I try to aggregate a large amount of data using time windows of different sizes using Kafka Streams.
I increased the cache size to 2 GB, but when I set the window size in 1 hour I get the CPU load of 100% and the application starts to slow down.
My code looks like this:
val tradeStream = builder.stream<String, Trade>(configuration.topicNamePattern, Consumed.with(Serdes.String(), JsonSerde(Trade::class.java)))
tradeStream
.groupBy(
{ _, trade -> trade.pair },
Serialized.with(JsonSerde(TokensPair::class.java), JsonSerde(Trade::class.java))
)
.windowedBy(TimeWindows.of(windowDuration).advanceBy(windowHop).until(windowDuration))
.aggregate(
{ Ticker(windowDuration) },
{ _, newValue, aggregate -> aggregate.add(newValue) },
Materialized.`as`<TokensPair, Ticker>(storeByPairs)
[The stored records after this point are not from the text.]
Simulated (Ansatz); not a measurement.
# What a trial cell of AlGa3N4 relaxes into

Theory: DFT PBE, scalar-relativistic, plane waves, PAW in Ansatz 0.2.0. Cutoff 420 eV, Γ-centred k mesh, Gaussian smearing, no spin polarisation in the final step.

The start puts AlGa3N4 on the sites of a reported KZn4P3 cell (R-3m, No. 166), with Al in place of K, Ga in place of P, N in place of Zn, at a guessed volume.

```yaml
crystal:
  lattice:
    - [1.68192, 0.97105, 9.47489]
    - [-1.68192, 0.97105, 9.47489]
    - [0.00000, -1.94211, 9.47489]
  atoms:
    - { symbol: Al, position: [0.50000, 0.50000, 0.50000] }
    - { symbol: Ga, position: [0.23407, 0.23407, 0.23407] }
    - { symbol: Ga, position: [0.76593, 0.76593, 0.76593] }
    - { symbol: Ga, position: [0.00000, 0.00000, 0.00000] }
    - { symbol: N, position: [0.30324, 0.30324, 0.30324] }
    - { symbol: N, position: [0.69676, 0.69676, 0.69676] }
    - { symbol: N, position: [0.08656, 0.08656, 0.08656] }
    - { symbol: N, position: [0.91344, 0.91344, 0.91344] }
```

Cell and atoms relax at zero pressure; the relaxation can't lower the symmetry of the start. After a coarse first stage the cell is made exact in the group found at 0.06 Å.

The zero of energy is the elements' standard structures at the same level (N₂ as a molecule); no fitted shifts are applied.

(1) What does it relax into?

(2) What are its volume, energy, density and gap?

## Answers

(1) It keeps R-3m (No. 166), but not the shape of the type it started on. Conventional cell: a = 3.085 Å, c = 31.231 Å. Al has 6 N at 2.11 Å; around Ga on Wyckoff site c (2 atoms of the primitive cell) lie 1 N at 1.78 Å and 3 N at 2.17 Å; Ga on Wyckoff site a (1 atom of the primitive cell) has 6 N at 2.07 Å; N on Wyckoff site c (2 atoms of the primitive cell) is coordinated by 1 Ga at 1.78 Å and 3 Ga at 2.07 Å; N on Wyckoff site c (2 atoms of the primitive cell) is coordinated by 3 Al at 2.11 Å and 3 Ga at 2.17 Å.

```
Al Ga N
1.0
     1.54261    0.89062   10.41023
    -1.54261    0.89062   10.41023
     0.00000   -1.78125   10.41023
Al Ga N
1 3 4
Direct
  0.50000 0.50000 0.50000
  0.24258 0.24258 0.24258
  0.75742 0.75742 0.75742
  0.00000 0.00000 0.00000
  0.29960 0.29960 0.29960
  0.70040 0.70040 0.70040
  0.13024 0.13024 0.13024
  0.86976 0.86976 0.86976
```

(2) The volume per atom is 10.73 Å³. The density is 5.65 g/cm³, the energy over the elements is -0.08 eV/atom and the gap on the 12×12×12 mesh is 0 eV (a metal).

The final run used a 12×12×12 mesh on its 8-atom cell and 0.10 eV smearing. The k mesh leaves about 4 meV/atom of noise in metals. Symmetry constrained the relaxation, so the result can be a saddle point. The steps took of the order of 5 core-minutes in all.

.withKeySerde(JsonSerde(TokensPair::class.java))
.withValueSerde(JsonSerde(Ticker::class.java))
)
.toStream()
.filter { tokensPair, _ -> filterFinishedWindow(tokensPair.window(), windowHop) }
.map { tokensPair, ticker -> KeyValue(
TickerKey(ticker.tokensPair!!, windowDuration, Timestamp(tokensPair.window().start())),
ticker.calcPrice()
)}
.to(topicName, Produced.with(JsonSerde(TickerKey::class.java), JsonSerde(Ticker::class.java)))
In addition, before sending the aggregated data to the kafka topic they are filtered by end time of the window in order send to topic just finished window.
Perhaps there are some better approaches for implementing this kind of aggregation?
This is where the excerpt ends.